Hello,

I'm a first year grad student that is fairly new to Stata. I'm working on a project in which I have to clean and analyze a secondary dataset found online. The dataset I am using is Cook County, IL sentencing data. The link to the data is: https://datacatalog.cookcountyil.gov...tg8v-tm6u/data.

The dataset has 221,170 observations, with each observation being a separate charge. Multiple charges can belong to the same court case, so multiple rows can pertain to the same value for the case_id variable.There are 37 variables, but many are repetitive for the analysis I will be doing (e.g. arrest date/arraignment date/sentencing date when I only need the year). I do not need to use all of them. Essentially the data look something like this:

Charge_Id Case_Id Offense Category Race Age Gender Charge Count
1 1 Narcotics White 27 Male 2
2 1 Narcotics White 27 Male 1
3 1 Robbery White 27 Male 1
4 2 Retail Theft Black 33 Female 3
5 2 Burglary Black 33 Female 1
6 3 Homicide Hispanic 46 Male 1
7 4 Battery White 22 Female 1

My question is: "Does the total amount of charges that a defendant receives on average vary by race?" My unit of analysis would be case_id, in other words each individual court case possibly containing multiple charges and offense categories. My DV would be total charge count, and my IV would be defendant race. I would then control for variables such as: offense category, law enforcement agency that made the arrest, age of defendant, gender, etc. The dataset is made entirely of string variables. So I destrung the ones I will use, and dummied out the non-numeric ones such as gender and race.
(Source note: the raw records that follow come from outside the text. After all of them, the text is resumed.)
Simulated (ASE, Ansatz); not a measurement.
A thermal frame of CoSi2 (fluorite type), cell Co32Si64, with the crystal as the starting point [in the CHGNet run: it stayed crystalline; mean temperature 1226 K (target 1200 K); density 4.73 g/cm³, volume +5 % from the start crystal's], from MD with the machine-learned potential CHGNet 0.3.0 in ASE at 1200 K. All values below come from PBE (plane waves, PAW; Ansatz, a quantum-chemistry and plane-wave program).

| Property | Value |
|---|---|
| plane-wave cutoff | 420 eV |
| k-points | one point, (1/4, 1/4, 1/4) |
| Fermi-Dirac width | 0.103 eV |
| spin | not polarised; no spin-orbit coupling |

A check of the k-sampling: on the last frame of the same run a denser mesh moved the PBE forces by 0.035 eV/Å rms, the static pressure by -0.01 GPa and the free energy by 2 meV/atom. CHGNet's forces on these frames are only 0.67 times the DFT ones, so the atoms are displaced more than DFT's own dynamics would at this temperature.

Where I am having difficulty is aggregating the data so that each row is a single case ID. As I said, each row represents a charge that is filed, and each charge filed could contain multiple counts. So one row might be the charge of robbery, but you were charged on 3 counts of it. Multiple rows, or charges, can pertain to a single case_id number. Therefore, each case_id number can contain charges from different offense categories (e.g. narcotics and robbery).

In an ideal world, my data would look something like this:
Case_Id Offense Category Race Age Gender Charge Count
1 Narcotics, Robbery White 27 Male 4
2 Retail theft, Burglary Black 33 Female 4
3 Homicide Hispanic 46 Male 1
4 Battery White 22 Female 1
My main issue is aggregating the data to the case_id level without altering the values for age, race, gender, etc. I am also unsure if it is possible to combine the different offense categories from multiple charges into one variable that contains them all.

What I have tried is collapsing by case_id, but that seems to mess with some of these data values. For example, I coded race as white=0; black=1; hispanic=2, But some of the values are showing up as decimals. Because all of the values should be the same for the same case_id, I figured taking the mean value would ensure the values stayed the same. I suspect missing values or errors in the recording are responsible for the values changing when I collapse. For reference, here is my code after destringing and/or dummying out the variables:

Code:
collapse (mean) sent_phase (mean) age (mean) sex ///
 (mean) def_race (sum) charge_count (mean) arrest_year, by(case_id)
This method does give me the total charge count I want, but at the expense of altering other variables which is obviously a serious issue. I am pretty stuck with this right now and am not sure exactly the best way to proceed. Should I be approaching the collapse command differently, or not be using collapse at all to solve this issue?

Thank you in advance for your time.